Saturday, April 17, 2010

Relative Stream of Consciousness on Acceptance

Today is April 17, 2010, if you want to get technical about it. As far as I'm concerned, though, it's Friday April 16, 2010 until the sun comes up.

Since we're considering this a Friday night, I'm a loser. At least I'm a loser according to most college students' standards. (Yep, that's a sweeping generalization, but I'm not pretending to be a journalist right now, so get over it.)

So I like to have a good time once upon a weekend night, but I'm not one of those people who needs to be wasted to feel validated. I'm not judging those who are that way or feel they have to be that way. I just hope they have the self-confidence not to judge people like me.

I have definitely judged people in the past for not living like I do. I know that's wrong. And tonight, a movie got me to re-visit a time when that idea really took hold.

Maybe it's cliche to say a movie affected me so deeply, especially since I'm tired and every little thing is completely profound. But I just watched the movie Crash, all by myself on a Friday night at college.

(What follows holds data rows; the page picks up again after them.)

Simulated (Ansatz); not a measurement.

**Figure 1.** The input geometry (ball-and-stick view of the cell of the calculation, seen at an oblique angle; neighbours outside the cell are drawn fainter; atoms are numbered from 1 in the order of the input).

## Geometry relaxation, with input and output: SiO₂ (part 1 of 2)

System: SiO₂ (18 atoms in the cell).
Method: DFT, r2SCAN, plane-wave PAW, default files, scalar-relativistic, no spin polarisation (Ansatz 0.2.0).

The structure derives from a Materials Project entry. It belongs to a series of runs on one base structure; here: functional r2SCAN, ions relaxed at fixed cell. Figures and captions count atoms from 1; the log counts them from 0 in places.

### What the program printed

I feel like I may have been meant to watch this movie alone so I could really appreciate it without feeling the need to mock or make comments just because there was someone to talk to.

I can't begin to summarize all the intensely important messages in the movie, so I'll write a little bit about a real-life experience it got me thinking about.

I've done most of my growing up so far in a super-safe western suburb of Cleveland. And I'm lucky to have the kinds of privileges I do.

My dad lived in the eastern suburbs of Cleveland, which are fine towns, too.

But when I was about 15, which actually wasn't so long ago, he moved to an apartment in Shaker Heights, right on the edge of the city. To get to his place, we drove through some neighborhoods that were relative culture shock for me.

He called these cross-town commutes gratitude drives.

At first, I was shocked. And I'll even admit I was a little scared. I've come to realize though, that fear of something different than you're used to is where hate comes from. Just about every person I know who has racist tendancies has little to no experience with cultures other than their own.

By the second or third drive into Shaker Heights, the run-down convenience stores, graffitied walls and abandoned houses were just plain normal. I could finally look past what I thought at first were scary neighborhoods and think about the people living in these houses and their stories.

These were people just like me. I really had trouble finding any meaningful differences. Parents go to work. Kids to school. Friends socialize.

People in my town do the same things every day.

So why should outward appearances have anything to do with my opinion of these people?

So their houses don't look like mine. Whatever. So their skin is a different color. Not an issue.

I'm so thankful my dad drove through those neighborhoods. He intended the gratitude drives to make us think about how much we have. But looking back, I'm grateful for another reason.

Because of those drives, I'm open-minded and unpredjudiced. Or at least I make a conscious effort to be those things. No one is perfect, and I don't pretend to be.

These experiences give me the ability to forget stereotypes and see a person for who he or she really is. Thanks, Dad.